DataHub Next standup

Agenda

Blockers and updates
- Rufus: conversation with David Gasquez
  - Pushed me to draw an architecture diagram that may be helpful https://app.excalidraw.com/l/9u8crB2ZmUo/RQX7IPEY2G 👈
Reminder of our goal: …
- Where are we at with loading remote files?
AOB
- 🐛 doubled headings on datahub.io/notes e.g. https://datahub.io/notes/markdown-pipeline
- Explain about the options for a Flowershow like experience i.e. "Pages" like or "Cloud" like

Next steps

Ola: create a new render pipeline for content using new markdown pages/test/[...slug].ts
Make a choice to try vercel if edge does not seem likely
Joao: deploy on vercel

Re markdown pipelines

https://datahub.io/notes/markdown-pipeline - this contains write-up of most of our work so far.

Goals

Can run against content pulled remotely (not on local disk)
Can easily enhance (what does that mean?)

Questions

What plugins currently work w/o filesystem ✅2023-03-09 almost all of them, maybe not wiki-link-plus
What work with v8 rather than node runtime? 🚧2023-03-09 unlikey to work given experience so far
What does a test for working look like for this pipeline?

testIt() {
  const out = parse(document)
  // need to test the render in some way i guess ...
}

Re MarkdownDB

Goal: we can replace contentlayer for local stuff.

Questions

Ola's questions

the upgrade of Flowershow template in datahub-next could probably be even cleaner, i.e. we could get rid of some more components that are currently included in @flowershow/core, but it would require a bit more time so I decided to first confirm if this is even needed ✅2023-03-09 maybe … if very fast and clear benefits
- How much time? ✅2023-03-09 around 2h
- What woud be the benefits? any bugs fixed and latest improvements to components installed with latest versions on core, no need to copy-paste stuff
- Q: are we going to use @floweshow/core as a dependency in the future? ✅2023-03-09 probably yes? is there a reason we wouldn't?
  - Why / Why not?
    - not sure, I thought we were considering somehow merging the two? Also, depends on how much do we want to customize stuff we import from core? If we need to customize them significantly we will end up copy-pasting and adjusting codeanyway. If only slight modifications are needed, then this can be done on @flowershow/core side - i.e. extending component API etc.
- it would require some slight refactoring as the custom layout was built using an old component (in the current Flowershow template we're importing it from core but here we need to use a custom one)
- also, some custom datahub-component are using components from the original template code (which are now included in the core package) and I thought maybe it's better to leave them as this way we are actually able to customize them (e.g. Card.jsx used in CollectionItem)
what

João's questions

Are we going to support querying based on frontmatter fields? ✅2023-03-10 yes
Are tags frontmatter fields? ✅2023-03-10 i would split them out to their own table
- What is a tag?
  - Obsidian: Tags are keywords or topics that help you quickly find the notes you want.
  - In Obsidian, tags are defined in the metadata, so in our cause it would endup in the frontmatter field. We probably could use the "LIKE" operator to select rows based on tags listed on the frontmatter field, but I think it would be better if tags had its own DB field.

What does obsidian have?

Read https://datahub.io/notes/obsidian

https://flowershow.app/notes/obsidian-database-research (read it raw in the repo 😬)

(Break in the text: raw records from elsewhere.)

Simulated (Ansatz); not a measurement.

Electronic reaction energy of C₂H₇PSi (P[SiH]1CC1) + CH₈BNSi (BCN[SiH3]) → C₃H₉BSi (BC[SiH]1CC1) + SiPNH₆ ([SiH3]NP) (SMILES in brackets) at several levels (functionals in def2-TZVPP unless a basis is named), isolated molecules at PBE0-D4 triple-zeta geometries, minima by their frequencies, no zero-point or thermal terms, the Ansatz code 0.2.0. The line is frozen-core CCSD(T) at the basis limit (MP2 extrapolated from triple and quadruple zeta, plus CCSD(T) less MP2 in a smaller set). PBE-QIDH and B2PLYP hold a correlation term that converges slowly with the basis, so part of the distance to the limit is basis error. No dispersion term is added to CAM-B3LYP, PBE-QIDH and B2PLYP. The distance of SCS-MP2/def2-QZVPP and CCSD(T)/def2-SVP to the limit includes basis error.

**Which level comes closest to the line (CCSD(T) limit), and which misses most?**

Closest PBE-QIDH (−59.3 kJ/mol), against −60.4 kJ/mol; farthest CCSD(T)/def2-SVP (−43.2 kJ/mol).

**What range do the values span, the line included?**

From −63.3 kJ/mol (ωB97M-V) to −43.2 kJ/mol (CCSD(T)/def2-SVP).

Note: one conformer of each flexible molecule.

class MarkdownFile extends File {

  links
  tags
  frontmatter
  metadata
}

Plan (Rufus)

Close out ../projects/product-plan-2023

Scratch (Rufus)

something about the decision tree for what you want e.g. if i want custom javascript components then …, if i want server side routing then …

Why? helps explain our choices.

e.g. datahub pages makes sense if xxx

../notes/content-monorepos idea again

Summary: obsidian is already so awesome locally. what is the add for us? why do you want to publish? or why do you want cloud?

Possible answers:

Collaboration in a team (or shared source of truth e.g. like a common github repo)
Scale: e.g. you grow to something where cloud is easier
Asset storage and processing
- e.g. images
- e.g. data - both storage and stuff like APIs
Workflows: this relates to previous point. 🔥 personally think this is the strongest item.

Came out of thought train where noticing

https://www.reddit.com/r/ObsidianMD/comments/11ma41d/tables_in_obsidian/
- https://forum.obsidian.md/t/csv-backed-data-table-idea/645/3 - someone moving off notion to obsidian and thinking about csv backed table

Aside: notice others already looking at obsidian and markdown as alternative to notion. i think this direction of travel is totally right. notes/markdown-is-eating-the-world

dropbase.io

Source: https://forum.obsidian.md/t/csv-backed-data-table-idea/645/5 (see previous item)

#links https://www.dropbase.io/ - just raised Feb 2023 1.75m VC round. Seems related to ../notes/data-import-tooling and e.g. flatfile etc.

We Raised a $1.75M Round Led by Gradient Ventures to Help Companies Unlock CSV/Excel Data and Automate Data Sharing Between Incompatible Systems

More about it:

Dropbase is a collaborative data import and data management platform. Dropbase helps companies import, validate, and manage all their data from CSV and Excel files inside cloud databases optimized to handle large amounts of data, with no technical help required. We’ll use the funding to expand our data platform capabilities and continue closing the gap between spreadsheets and analytical databases.